You should not be able to call another tcp read while the flushing loop is running.

When the error is in the S7Multivar read, usually the problem is that I'm requesting 3 DB blocks but in the result I have only one data block. The other datablock arrives later and with the workaround I throw all away. It's better to have less data but right, instead of more data but wrong (In a polling scenario).

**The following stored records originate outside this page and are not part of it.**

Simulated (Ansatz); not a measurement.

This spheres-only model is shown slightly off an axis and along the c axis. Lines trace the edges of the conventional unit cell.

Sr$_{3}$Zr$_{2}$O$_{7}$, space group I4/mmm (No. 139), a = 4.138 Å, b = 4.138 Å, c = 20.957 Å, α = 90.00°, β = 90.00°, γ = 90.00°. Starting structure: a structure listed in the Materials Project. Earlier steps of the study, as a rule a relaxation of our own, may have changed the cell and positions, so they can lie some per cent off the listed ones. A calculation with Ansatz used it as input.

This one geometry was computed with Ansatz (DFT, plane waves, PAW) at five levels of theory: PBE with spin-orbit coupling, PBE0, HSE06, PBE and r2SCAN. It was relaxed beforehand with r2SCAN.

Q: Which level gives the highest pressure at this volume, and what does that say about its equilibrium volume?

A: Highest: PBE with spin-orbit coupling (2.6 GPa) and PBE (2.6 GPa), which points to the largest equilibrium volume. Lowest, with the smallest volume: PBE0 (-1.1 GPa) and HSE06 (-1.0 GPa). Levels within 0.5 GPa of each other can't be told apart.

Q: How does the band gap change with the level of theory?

Obviously the changes should be re-engineered. Thank you

gambgia avatar Mar 18 '19 14:03 gambgia

Close due to inactivity

fbarresi avatar Jun 02 '20 18:06 fbarresi

I am having the same problem. Apart from @gambgia solution, just closing (Close()) the socket when the connection fails ( LastError = S7Consts.errTCPDataReceive;) seems to help. The following is an example, not a solution:

#public int Receive(byte[] Buffer, int Start, int Size)
        {

            int BytesRead = 0;
            LastError = WaitForData(Size, _ReadTimeout);
            if (LastError == 0)
            {
                try
                {
                    BytesRead = TCPSocket.Receive(Buffer, Start, Size, SocketFlags.None);
                }
                catch
                {
                    LastError = S7Consts.errTCPDataReceive;
                }
                if (BytesRead == 0) // Connection Reset by the peer
                {
                    LastError = S7Consts.errTCPDataReceive;
                    Close();
                }
            }
  // CLOSING THE SOCKET ON TCP ERROR:
		    if (LastError == 5)
		    {
		        Close();
                    }
            return LastError;
        }

Any ideas on how this can be solved? Would just closing the socket work or are there any side effects?

Thanks.

josbri avatar Jan 13 '21 11:01 josbri

Hi! Please apologize my late reply. No, Closing the socket would no cause any side effects.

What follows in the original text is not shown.